WA Water Quality Dashboard
Interactive visualization of nitrate and orthophosphate measurements across Washington, comparing surface and ground water samples.
Project overview
This project turns raw water quality measurements into a single interactive dashboard that lets you explore nutrient patterns across Washington, compare surface vs ground water, and evaluate seasonality. The work is end-to-end: data ingestion, cleaning, relational modeling, analysis, and a public-facing dashboard.
Goals
- Make nutrient signals interpretable. Nitrate and orthophosphate are common indicators for nutrient loading and water quality concerns, but raw tables are hard to parse.
- Support comparisons that are fair. Compare groups using consistent time windows, sampling types, and aggregation rules.
- Keep lineage traceable. Every chart in the dashboard should be reproducible from the pipeline outputs.
- Standardize messy terminology. Across sources and tables, attribute names and units can be inconsistent and break cross-sheet filtering unless normalized.
- Expose uncertainty. Summaries include sample sizes and uncertainty where appropriate.
- Deliver a public-facing artifact. A clear story: data aggregating decisions + analytics + a dashboard that answers real questions.
Analyses shown in the dashboard
The dashboard mixes exploratory visualization with a small set of targeted statistical comparisons. This provides interpretable summaries that help a user answer practical questions like: “Do concentrations differ by season?” and “Do patterns look different between ground and surface water?”
- Seasonal comparison tests: summer vs winter mean comparisons per chemical and water type using bootstrap analysis.

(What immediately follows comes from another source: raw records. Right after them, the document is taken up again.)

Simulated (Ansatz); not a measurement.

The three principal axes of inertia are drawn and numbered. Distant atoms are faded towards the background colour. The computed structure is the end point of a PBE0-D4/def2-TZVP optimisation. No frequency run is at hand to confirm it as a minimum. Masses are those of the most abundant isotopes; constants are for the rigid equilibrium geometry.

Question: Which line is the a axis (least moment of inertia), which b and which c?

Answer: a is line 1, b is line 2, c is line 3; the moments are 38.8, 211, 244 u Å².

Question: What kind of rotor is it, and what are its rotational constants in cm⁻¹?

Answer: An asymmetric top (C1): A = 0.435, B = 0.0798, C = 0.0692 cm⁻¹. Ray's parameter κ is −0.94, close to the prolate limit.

- Confidence intervals: 95% CIs displayed alongside effect estimates to show uncertainty, not just a p value.
- Mapping and distribution views: spatial context + distribution plots to identify outliers and site-to-site variation.
Key results
The specific numbers below reflect the analytical summaries produced by the statistical tests and displayed in the dashboard (Summer vs Winter mean comparisons). Interpret them as “estimated difference between groups” with uncertainty and sample size context.
| Chemical | Water type | Effect | 95% CI | p value | Sample sizes |
|---|---|---|---|---|---|
| Nitrate | Groundwater | 1.83 | [0.80, 3.00] | 0.00 | n=72 (summer), n=24 (winter) |
| Surface Water | -0.80 | [-3.88, 1.81] | 0.55 | n=162 (summer), n=116 (winter) | |
| Orthophosphate | Groundwater | -0.01 | [-2.92, 7.62] | 0.21 | n=96 (summer), n=34 (winter) |
| Surface Water | 2.94 | [-6.42, 0.10] | 0.63 | n=137 (summer), n=80 (winter) |
What this means: Nitrate groundwater has significant evidence for seasonality between the summer and winter seasons. The positive effect value represents higher summer measurements compared to winter measurements. However, for the other 3/4 of these seasonal comparisons, the uncertainty intervals overlap zero and the p values are not small. That is evidence that the seasonal mean differences are not strongly separated for these measurements, as shown in this analysis. The more useful signal may be spatial variation, site-specific behavior, and differences by water type, which the dashboard makes easy to explore.
Data and structure
The dashboard is built from the Water Qaulity Portal (WQP) monitoring measurements that include site metadata (location and identifiers), sampling context (water type),and chemistry measurements The pipeline reshapes these into analysis-ready tables that are easy to join and filter reliably inside Tableau.
| What it contains | Why it exists | |
|---|---|---|
| sites | Site identifiers, names, lat/lon, and watershed fields. | Separates stable site metadata from measurement-level data to avoid duplication and enable mapping. |
| results | Measurement records keyed by site, date/time, water type, and chemical. | Single canonical measurement table for filtering and aggregation. |
| agg_month | Monthly aggregation by chemical and water type (counts and summary statistics). | Makes seasonality exploration fast and consistent across charts. |
| test_results | Precomputed hypothesis tests and confidence intervals for defined comparisons. | Lets the dashboard display analytical summaries without recomputing statistics inside Tableau. |
Pipeline and QA decisions
Standardization
Normalized chemical labels/units and site names to one canonical dimension.
Typed outputs
Loaded raw CSVs into staging tables, then cast into analysis tables to prevent joining issues.
Reproducibility
All derived fields and aggregations are produced in SQL Server so Tableau stays lightweight and consistent.
- Unit and format handling: enforced consistent numeric units and date parsing.
- Missingness strategy: missing values are retained as missing (not converted to zero), and summaries track sample counts. Samples at the detection limit are also inlcuded and tracked.
- Aggregation rules: monthly summaries use consistent grouping keys so charts agree with each other across pages.
Limitations and next steps
Limitations
- Non-uniform sampling: monitoring data often has uneven coverage across sites and time, which affects interpretability.
- Confounding: season is correlated with flow, land use, and sampling effort, so simple group comparisons can miss structure.
- Unit and method differences: even after cleaning, lab methods and reporting conventions can introduce variability.
Next steps
- Add stratified views: break out comparisons by watershed or region, not only statewide summaries.
- Model-based layer: add a simple hierarchical model or regression adjustment to control for site and season simultaneously.
- Data quality flags: surface detection limits, censored values, and method codes more explicitly in the dashboard.